Baby Priest: "I honor you, Captain."

Gantrol: "It always ends the same way. Neither mother nor daughter can change that."

5 out of 6 tried and true Trek traditions.

--
Happy birthday, Mom!

2 comments:

Billie Doux said...

I am again pleading with the Star Trek Powers That Be to give Anson Mount's Christopher Pike his own series. Mount was just outstanding. I knew exactly what I was going to see when he touched the crystal, but it was still incredibly effective. Also effective that he didn't see past it to what happened at the end of "The Menagerie." Not to mention the fact that he was strong enough to take on that future, and then keep it to himself.
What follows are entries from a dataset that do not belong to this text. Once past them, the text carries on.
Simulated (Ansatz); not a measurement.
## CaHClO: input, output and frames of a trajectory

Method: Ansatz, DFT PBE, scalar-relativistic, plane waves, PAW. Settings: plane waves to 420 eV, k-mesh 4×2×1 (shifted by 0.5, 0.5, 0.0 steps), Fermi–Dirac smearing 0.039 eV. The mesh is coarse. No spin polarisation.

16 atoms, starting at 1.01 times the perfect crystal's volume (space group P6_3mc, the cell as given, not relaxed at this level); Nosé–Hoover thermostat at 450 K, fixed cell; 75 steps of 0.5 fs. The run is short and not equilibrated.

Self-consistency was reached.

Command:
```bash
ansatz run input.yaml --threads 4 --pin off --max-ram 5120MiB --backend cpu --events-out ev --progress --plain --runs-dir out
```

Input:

The Reno scene with Dr. Culber reminded me of McCoy saying, "Somebody discovered a hangnail." Which he said in "The Menagerie!" Someone did that on purpose.

BrianN said...

As someone who hated the idea of shoehorning in TOS characters into Disc (and not liking the limitations of the universe being so tied to TOS), I have to say that Id rather have more stories with this Pike than Picard. I love TNG, Picard, Patrick Stewart, etc...but Anson's performances are really quite amazing.
Its really a shame that Discovery came out in our current time in the fact that it was dismissed by so many right off the bat because it had a black female as lead character and asian female as captain (even though that lasted only two episodes then we were back to white male...which i dont care about; a character's demographics dont matter to me, their character does) and many people cant even judge this on its own merits or demerits.